Connectors, Tasks, and Workers

This section describes how Kafka Connect for MapR-ES work and how connectors, tasks, offsets, and workers are associated wth each other.

Connectors

Connectors (or a connector instance) are logical jobs that are responsible for managing the copying of data between MapR-ES and another systems. Each connector instantiates a set of tasks that copies the data. By allowing the connector to break a single job into many tasks, support is built-in for parallelism and scalable data copying with very little configuration. Connector plugins are jars that add the classes that implement a connector.

Offsets

As connectors run, Kafka Connect tracks offsetsfor each one so that connectors can resume from their previous position in the event of failures or graceful restarts for maintenance. They track the current position in the stream of data being copied and because each connector may need to track many offsets for different partitionsof the stream. For example, when loading data from a database, the offset might be a transaction ID that identifies a position in the database change log.

Users generally do not need to worry about the format of offsets, especially since they differ from connector to connector. However, Kafka Connect does require persistent storage for offset data to ensure it can recover from faults. This storage for offset data is configurable. See Standalone Worker Configuration Options and Distributed Worker Configuration Options

Workers

Connectors and tasks are logical units of work and must be scheduled to execute in a process. Kafka Connect calls these processes workers. With Kafka Connect for MapR streams, the worker processors run as a service. This service can be run in either standalone mode or distributed mode.
  • In standalone mode, the cluster consists of a single worker that is supplied with tasks that are useful for testing and debugging purposes.
  • In distributed mode, the cluster consisting from multiple workers with the same group.id, offset.storage.topic, and config.storage.topic. Connector tasks are submitted via the Kafka Connect REST API.

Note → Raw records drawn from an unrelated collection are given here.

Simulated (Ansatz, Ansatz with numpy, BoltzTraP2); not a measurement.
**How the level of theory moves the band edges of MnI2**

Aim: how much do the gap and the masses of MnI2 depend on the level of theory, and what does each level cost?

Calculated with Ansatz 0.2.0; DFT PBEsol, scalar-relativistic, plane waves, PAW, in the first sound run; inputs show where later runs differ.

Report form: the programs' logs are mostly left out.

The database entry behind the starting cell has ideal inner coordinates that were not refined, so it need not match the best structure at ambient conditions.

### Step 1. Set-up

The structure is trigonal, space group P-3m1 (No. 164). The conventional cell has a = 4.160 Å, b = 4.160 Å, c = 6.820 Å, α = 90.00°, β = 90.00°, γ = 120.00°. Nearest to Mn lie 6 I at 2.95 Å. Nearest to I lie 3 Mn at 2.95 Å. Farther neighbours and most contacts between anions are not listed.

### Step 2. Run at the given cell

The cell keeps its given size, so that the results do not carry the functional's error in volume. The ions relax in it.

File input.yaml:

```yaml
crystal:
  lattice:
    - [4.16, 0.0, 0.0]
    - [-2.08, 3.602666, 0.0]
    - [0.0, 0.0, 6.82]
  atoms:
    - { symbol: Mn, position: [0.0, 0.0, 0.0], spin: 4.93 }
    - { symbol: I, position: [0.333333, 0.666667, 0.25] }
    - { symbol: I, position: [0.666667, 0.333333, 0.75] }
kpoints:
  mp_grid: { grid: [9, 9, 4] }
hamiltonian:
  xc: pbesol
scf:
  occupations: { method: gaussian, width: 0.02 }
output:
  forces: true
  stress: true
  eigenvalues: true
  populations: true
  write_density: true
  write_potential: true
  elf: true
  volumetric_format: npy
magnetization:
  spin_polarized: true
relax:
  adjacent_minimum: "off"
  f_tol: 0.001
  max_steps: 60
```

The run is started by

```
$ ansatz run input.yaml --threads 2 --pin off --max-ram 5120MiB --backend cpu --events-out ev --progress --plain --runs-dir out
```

The following list the location of the standalone and distributed worker configuration files:

/opt/mapr/kafka/kafka-0.9.0/config/connect-standalone.properties
/opt/mapr/kafka/kafka-0.9.0/config/connect-distributed.properties
Note: Distributed mode is supported on MapR 5.2.1 and above
Note: Port 8083 is the default port.
Note: If you running multiple workers on the same node, the rest.port parameter must be different for each worker.